Archive for April, 2009

Chrome Shorts

Thursday, April 30th, 2009

OH MY GOD! The Chrome Shorts are really cute! It’s as if I’m turning into a small kids awestruck by some of the videos! Good timing! Have been pretty stressed up getting things right in my mind (while getting ready for exams).

Anyway, this one is the cutest! Shit! The cat and the video is just so cute!

(Watch the other 10 videos from YouTube’s Chrome channel.

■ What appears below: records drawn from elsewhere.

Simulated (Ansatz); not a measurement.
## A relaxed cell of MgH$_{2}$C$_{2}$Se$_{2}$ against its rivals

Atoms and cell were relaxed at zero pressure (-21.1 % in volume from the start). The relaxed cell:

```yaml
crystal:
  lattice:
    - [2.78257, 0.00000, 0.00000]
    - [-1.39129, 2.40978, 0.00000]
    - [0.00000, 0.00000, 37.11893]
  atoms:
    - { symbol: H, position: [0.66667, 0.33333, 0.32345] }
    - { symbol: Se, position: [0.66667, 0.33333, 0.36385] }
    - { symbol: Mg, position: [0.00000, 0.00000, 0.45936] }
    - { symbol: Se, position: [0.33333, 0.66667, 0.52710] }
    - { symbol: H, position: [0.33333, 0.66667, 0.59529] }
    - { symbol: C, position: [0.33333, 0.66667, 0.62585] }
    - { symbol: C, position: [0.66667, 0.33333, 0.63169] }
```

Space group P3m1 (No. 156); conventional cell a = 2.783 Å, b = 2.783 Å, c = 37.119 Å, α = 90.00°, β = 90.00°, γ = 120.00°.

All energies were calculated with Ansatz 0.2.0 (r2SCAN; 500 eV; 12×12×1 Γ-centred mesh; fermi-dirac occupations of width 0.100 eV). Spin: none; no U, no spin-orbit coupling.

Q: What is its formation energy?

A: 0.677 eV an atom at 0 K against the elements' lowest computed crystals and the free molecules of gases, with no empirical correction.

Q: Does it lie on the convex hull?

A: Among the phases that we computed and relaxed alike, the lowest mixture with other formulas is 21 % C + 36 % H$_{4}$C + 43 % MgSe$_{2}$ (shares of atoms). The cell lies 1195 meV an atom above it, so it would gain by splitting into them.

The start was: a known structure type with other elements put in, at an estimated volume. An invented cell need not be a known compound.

Introduction to Probability (book)

Wednesday, April 29th, 2009
Introduction to Probability, 2e

I have finally decided to get this book. Have been struggling quite a bit with some more complex probability for mathematical and systems modeling and for my research. So I thought getting more rigorous grounding would help. Seems that a lot of people are recommending this book, so I thought I’ll give it a try. Will update after I completed at least several chapters of the book. (Well, the book itself won’t arrive for another week or so.)

Closure in Java

Monday, April 20th, 2009

I believe Closure should be part of any modern language, so I was delighted to read about Closure for Java (currently a JSR draft I believe) from here. Currently, Closure is not implemented in Java and is impossible to implement in its natural form. We can attempt to implement closures using anonymous objects, but that comes with two main issue: (1) it can not access non-final variables defined in its enclosing code; (2) you have to define closure interface for every possible scenario. We really can’t do anything with the first problem; but, as we see later, we can simplify the syntax considerably. Here is an example:

public interface ClosureIntReturnInt {
  public int invoke(int arg1);
}

@Test
public void testNaiveClosure() {
  final int a = 1; // This must be final!
  ClosureIntReturnInt addA =
      new ClosureIntReturnInt() {
    public int invoke(int v) {
      return v + a;
    }
  };

  assertEquals(3, addA.invoke(2));
}

This is obviously not a very good solution. So my first instinct would be to genericize the closure interface. Sure enough, it simplifies the problem by quite a bit. Here is my genericize Closure interface:

public interface Closure0Arg<R> {
  public R invoke();
}
public interface Closure1Arg<R, A1> {
  public R invoke(A1 arg1);
}
public interface Closure2Args<R, A1, A2> {
  public R invoke(A1 arg1, A2 arg2);
}
.
.
.

Sure enough, this works fine and it becomes much easier to use. It is of course still inconvenient for people who came from functional programming world. The problem is: (1) there is no universal Closure, that means you have to keep track of the Closure type as type annotation, many, including me would love to ditch the cumbersome type annotation; (2) you have to write the interface for each number of arguments (much better than writing for each argument type of course, but still…).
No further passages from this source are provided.